What a CP12 Certificate Actually Is
CP12 stands for Certificate of Gas Safety, sometimes called a Gas Safety Record. The term CP12 comes from older industry terminology but remains widely used by landlords, letting agents, and engineers alike. It is the document a Gas Safe registered engineer must produce after carrying out a gas safety check on the appliances and installation at a property.
The certificate is not optional and it is not a courtesy. Under Regulation 36 of the Gas Safety (Installation and Use) Regulations 1998, a landlord has a legal duty to ensure gas appliances, fittings, flues, and associated pipework are checked every 12 months by a competent person. The engineer who carries out that check must provide a record of the inspection. That record is the CP12.
The CP12 applies to domestic and some commercial premises. For sole-trader gas engineers, the most common scenario is residential rental properties, but you may also issue them for houses in multiple occupation, holiday lets, and certain commercial kitchens depending on how the property is classified. Each address and each relevant appliance gets its own record, and you need to keep a copy for at least two years.

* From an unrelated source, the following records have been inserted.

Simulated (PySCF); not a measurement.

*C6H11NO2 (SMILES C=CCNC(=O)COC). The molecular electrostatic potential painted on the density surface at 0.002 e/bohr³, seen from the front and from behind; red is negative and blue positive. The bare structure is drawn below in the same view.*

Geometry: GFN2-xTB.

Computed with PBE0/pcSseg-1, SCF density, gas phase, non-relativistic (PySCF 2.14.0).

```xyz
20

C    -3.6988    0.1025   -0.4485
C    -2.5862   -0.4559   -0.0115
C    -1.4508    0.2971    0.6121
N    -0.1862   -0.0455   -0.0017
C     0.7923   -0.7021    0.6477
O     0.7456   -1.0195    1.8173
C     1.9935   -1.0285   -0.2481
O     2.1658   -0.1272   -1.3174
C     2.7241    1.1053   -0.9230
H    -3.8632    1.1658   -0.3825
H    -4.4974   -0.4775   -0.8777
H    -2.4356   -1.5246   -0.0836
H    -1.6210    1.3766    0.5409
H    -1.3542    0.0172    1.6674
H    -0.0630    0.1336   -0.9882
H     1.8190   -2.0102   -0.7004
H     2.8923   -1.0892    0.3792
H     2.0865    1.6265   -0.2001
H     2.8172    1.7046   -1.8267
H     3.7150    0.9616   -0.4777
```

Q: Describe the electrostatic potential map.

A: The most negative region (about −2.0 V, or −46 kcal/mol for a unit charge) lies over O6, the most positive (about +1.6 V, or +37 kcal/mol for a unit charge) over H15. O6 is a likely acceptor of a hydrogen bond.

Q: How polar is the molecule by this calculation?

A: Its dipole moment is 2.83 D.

The Legal Framework: Regulation 36 and Your Obligations
The Gas Safety (Installation and Use) Regulations 1998 are the central piece of legislation here. Regulation 36 sets out the landlord's duty to arrange annual gas safety checks, but it also sets out what the resulting record must contain. If the record you issue does not include all the required elements, it is not a valid CP12, regardless of whether the inspection itself was competent.
Regulation 36(3) specifies the minimum information a gas safety record must include: the date of the inspection, the address of the premises, the name and address of the landlord or their agent, a description of and the location of each appliance or flue checked, the name, registration number, and signature of the engineer, the results of the checks, and any defects identified together with any action taken.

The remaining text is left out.